The only time FICO scores increase significantly (say, 15-20 points) is from a major event... not day to day normal stuff.  In terms of Age of Accounts factors, in my previous post I mentioned the only one (AoYA crossing 12 months) that typically results in scoring impact that large.  Other events that cause a score to shift in a "chunk" [15-20 points or more] are generally related to the two largest slices of the FICO pie, Payment History and Amounts Owed.  If a significant change happens in either of those sectors, certainly a more dramatic score change can happen... and in that case I would say yes, there would be a significant (relative to the score change) difference in the risk level of that profile from 1 day to the next.  For example, someone goes to sleep on a Monday night with their score of X and they wake up on Tuesday to find their final 90 day late payment fell off their report and their score is 75 points higher.  Yes, they are significantly less risky on Tuesday due to a major negative item no longer being present on their CR.

Message 6 of 27
Anonymous
Not applicable

Re: Speculation Why FICO Score Increases In Chunks

Indeed, you pointed-out a very interesting fact: AAoA can result in significant jump. From a technical perspective, this does not make any sense. A person whose AAoA is 11 months, 30 days, 23 hours, 59 minutes, and 59 seconds, is not, say 25 points more risky than someone whose AAoA is 12 months. In that regard, instead of letting score jump this way, it makes more sense to let score increase gradually, according with AAoA, in a linear way. It can be proven that the gradual method would be more appealing to an actuary, because, it reveals a truer risk-profile of the borrower at any given point in time than the jump method. [Baddies, OTOH, can be considered a different matter].

Message 7 of 27
Anonymous
Not applicable

Re: Speculation Why FICO Score Increases In Chunks


@Anonymous

But what I mean to say was...the banks do not control when the bank receives the "Free" FICO score from FICO. FICO controls that. 

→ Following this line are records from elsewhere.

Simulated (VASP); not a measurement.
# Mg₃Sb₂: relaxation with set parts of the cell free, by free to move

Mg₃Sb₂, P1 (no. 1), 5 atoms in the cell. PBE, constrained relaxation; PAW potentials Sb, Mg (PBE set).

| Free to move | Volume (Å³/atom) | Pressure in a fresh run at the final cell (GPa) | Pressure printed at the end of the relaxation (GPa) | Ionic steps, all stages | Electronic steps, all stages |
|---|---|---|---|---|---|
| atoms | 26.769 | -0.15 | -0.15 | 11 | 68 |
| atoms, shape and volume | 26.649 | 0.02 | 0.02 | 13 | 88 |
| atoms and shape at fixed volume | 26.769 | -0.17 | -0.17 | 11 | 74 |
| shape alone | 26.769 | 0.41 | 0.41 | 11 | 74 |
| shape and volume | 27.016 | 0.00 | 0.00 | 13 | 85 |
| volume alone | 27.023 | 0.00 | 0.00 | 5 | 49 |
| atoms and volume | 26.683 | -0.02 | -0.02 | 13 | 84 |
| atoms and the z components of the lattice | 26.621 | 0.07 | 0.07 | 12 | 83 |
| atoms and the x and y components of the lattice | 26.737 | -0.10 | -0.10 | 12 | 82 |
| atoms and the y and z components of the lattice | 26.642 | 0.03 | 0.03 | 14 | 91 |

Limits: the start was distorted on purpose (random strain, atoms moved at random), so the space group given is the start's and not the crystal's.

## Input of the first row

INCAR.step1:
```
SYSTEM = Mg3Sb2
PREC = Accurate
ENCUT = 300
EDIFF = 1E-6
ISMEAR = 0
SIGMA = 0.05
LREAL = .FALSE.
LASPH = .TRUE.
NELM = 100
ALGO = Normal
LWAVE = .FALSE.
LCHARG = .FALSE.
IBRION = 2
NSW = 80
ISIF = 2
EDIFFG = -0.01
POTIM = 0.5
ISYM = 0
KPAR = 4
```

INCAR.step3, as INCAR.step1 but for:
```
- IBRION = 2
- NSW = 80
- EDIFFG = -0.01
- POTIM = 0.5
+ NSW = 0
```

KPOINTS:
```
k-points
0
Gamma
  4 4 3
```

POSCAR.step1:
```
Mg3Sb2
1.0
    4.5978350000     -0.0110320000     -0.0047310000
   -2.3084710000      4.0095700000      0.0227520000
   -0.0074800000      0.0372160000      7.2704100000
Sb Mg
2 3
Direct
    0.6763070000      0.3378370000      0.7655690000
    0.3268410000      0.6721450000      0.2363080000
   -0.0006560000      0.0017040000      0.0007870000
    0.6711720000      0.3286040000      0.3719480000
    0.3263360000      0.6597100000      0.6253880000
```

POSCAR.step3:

I'm not sure how you figure this.  A free FICO score is pulled by the lender usually at or around the same time every cycle.  I've had Discover for several years and can only think of once or twice that my score didn't update on the 4th or 5th of the month.  It's very consistent.  CO offers VS (not FICO) so they're sort of irrelevant and depending on your Chase product (I know Slate offers FICO) most offer the VS flavor as well.  If a lender decides to wait a period of days or longer to display your new FICO score, that's on them, not FICO.  Any time you're provided with a FICO score, there will be a date attached/associated with that pull.  Citi for example is notoriously slow in providing the customer with their update.  Citi may pull your score on the 25th of a month (for example) and then not provided it on their web site until the 12th or so of the following month.  That has nothing at all to do with FICO "controlling" when the bank gets the score, as the score is time-stamped with the date of the pull.  Whether or not the lender updates that [monthly] score on their web site promptly or waits a bit is up to them, but your score is still your score at the moment that it's pulled.

Message 8 of 27
Anonymous
Not applicable

Re: Speculation Why FICO Score Increases In Chunks


@Anonymous

Indeed, you pointed-out a very interesting fact: AAoA can result in significant jump.


Not AAoA; AoYA.  I've never seen an AAoA threshold crossing result in a significant score gain... mostly 4-6 points, which I would classify as "gradual" over time.  AoYA on the other hand tells a much different story.  It's been proven that those that haven't opened an account within the last year are less risky than those that have.  It's that simple.  You can argue if you want of those 15 points or so should come back more gradually, but I don't see the point.  If people at < 12 months AoYA as a group are more risky than people at > 12 months AoYA, I see no problem with a 15 point or so bump at that point in time crossing.

Message 9 of 27
Anonymous
Not applicable

Re: Speculation Why FICO Score Increases In Chunks


@Anonymous
  Any time you're provided with a FICO score, there will be a date attached/associated with that pull.  Citi for example is notoriously slow in providing the customer with their update.  Citi may pull your score on the 25th of a month (for example) and then not provided it on their web site until the 12th or so of the following month.  That has nothing at all to do with FICO "controlling" when the bank gets the score, as the score is time-stamped with the date of the pull.  Whether or not the lender updates that [monthly] score on their web site promptly or waits a bit is up to them, but your score is still your score at the moment that it's pulled.

The presumption here is that it is the bank that is the "culprit" for delaying the update. Example: Let's say you are with Chase. Your new score is normaly visible around the 5th of the month. One month, check on the 5th, and it is not there. Then you check on the 6th, not there. 7th, nope. 8th, nope, 9th, nope. Finally, on 10th of month, it says, "FICO score as of 3rd of month is 700". What I am saying might be happening:

 

The bank actually does not have your new score in their computers at all. What's happening is that, when user clics on the VIEW SCORE button, the computers at Chase go pull a record of score from FICO. So every time user clicks, info is pulled from FICO (not credit bureau). Then, the "culprit" would be FICO: They grab your credit file from EQ/EX/TU on the 3rd. They compute your score on the 3rd. And then they sit. You come to Chase on the 5th, thinking it will probably be updated, and every time you click, it has not updated. You try 6th, 7th, etc. At some point in all of this FICO, says: OK, we've made him wait long enough.... And FICO finally provides the update that FICO has been sitting on to Chase.

 

I decided about 3 months ago to check this hyothesis. If FICO is doing what I think they are doing, then clicking on the VIEW SCORE button over and over, every day, starting with the "usual" day, should result in FICO witholding score. So that's what I did. I went to my Amex account, and banged on the VIEW SCORE button over and over, and sure enough, the gap between my "usual" update day and the day that it was finally shown to me on my Amex account was 15 days!